Tag Archives: Poetry Readings

What Was Lost

I open by alluding to the work of Herbert Morris, unfairly overlooked amid triumphant commercialism, disposable art…shameless, unabashed self-promotion. Taxing intelligence, quietly insisting: reader required, no idle spectator—

          The body knows deceptions long and lucid.

The masters have gone, banished from healthy curriculum. The loss is bitterly quantifiable. Emerson: “In love, in art, in avarice, in politics, in labor, in games, we study to utter our painful secret.”

The simple act of having written, of piecing together a few lines of verse—in no way necessitates publication. Though why listen to anybody else? Everyone a priest, everyone a poet. Why bother with Horace (echoed by Robert Frost and several others), advocating a lengthy period of total sequestration? Poems must settle on their own. And that takes time.

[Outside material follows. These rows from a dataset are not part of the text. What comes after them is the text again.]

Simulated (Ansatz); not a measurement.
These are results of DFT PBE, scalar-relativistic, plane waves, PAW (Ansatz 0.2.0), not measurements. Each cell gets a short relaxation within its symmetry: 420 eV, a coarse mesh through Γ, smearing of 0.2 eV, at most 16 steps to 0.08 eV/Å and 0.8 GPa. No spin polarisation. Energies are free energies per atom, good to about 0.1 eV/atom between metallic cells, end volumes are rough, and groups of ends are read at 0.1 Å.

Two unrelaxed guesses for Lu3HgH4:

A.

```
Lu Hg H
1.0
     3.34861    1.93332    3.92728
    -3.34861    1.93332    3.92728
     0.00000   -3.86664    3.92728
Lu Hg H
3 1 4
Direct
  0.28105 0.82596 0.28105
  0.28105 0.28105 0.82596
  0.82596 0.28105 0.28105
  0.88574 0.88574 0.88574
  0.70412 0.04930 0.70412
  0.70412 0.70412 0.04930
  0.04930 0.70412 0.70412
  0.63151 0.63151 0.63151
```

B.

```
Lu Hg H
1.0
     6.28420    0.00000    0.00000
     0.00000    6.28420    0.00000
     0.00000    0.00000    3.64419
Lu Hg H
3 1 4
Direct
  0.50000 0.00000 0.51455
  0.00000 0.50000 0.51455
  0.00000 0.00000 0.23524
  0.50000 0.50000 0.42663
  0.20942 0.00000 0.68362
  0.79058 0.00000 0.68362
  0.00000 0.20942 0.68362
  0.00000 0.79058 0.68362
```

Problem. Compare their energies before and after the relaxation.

Like the relentless cicada, generously provided a protective bone, spared its own deafening crescendo…today’s poets (I cringe evoking that designation) dash onto the stage, impervious to criticism.

The work itself…subdued by the incredible demand for notice—desperate push for publicity. Next in line, poet laureate of the cul-de-sac…where longevity takes the prize, rewarding senescence over quality of thought and masterful composition.

I ask fair reading.

But it makes perfect sense, as the deluge continues to overwhelm, that advertisement steals the primary focus of today’s writer, with increasing effort devoted to marketing. “Vanity of vanities…”

Joseph Epstein, ca. 1995: “To provide only a single depressing statistic, I read somewhere that there are currently 26,000 registered poets in the United States. Where, it will be asked, do they register? With the Associated Writing Programs, I gather, which are chiefly made up of teachers of writing, who are even now busy producing still more poets, who will go on to teach yet more poets, who will…so that in twenty years’ time we will have 52,000 registered poets. Degas, more than a century ago, remarked: ‘We must discourage the arts.’ Sometimes that doesn’t seem a bad idea.”

Prediction fulfilled (and likely exceeded)—that’s an annual buffet of 1,000 poets per week. Revolting even to the most determined glutton.

There’s little I can admire in much contemporary poetry.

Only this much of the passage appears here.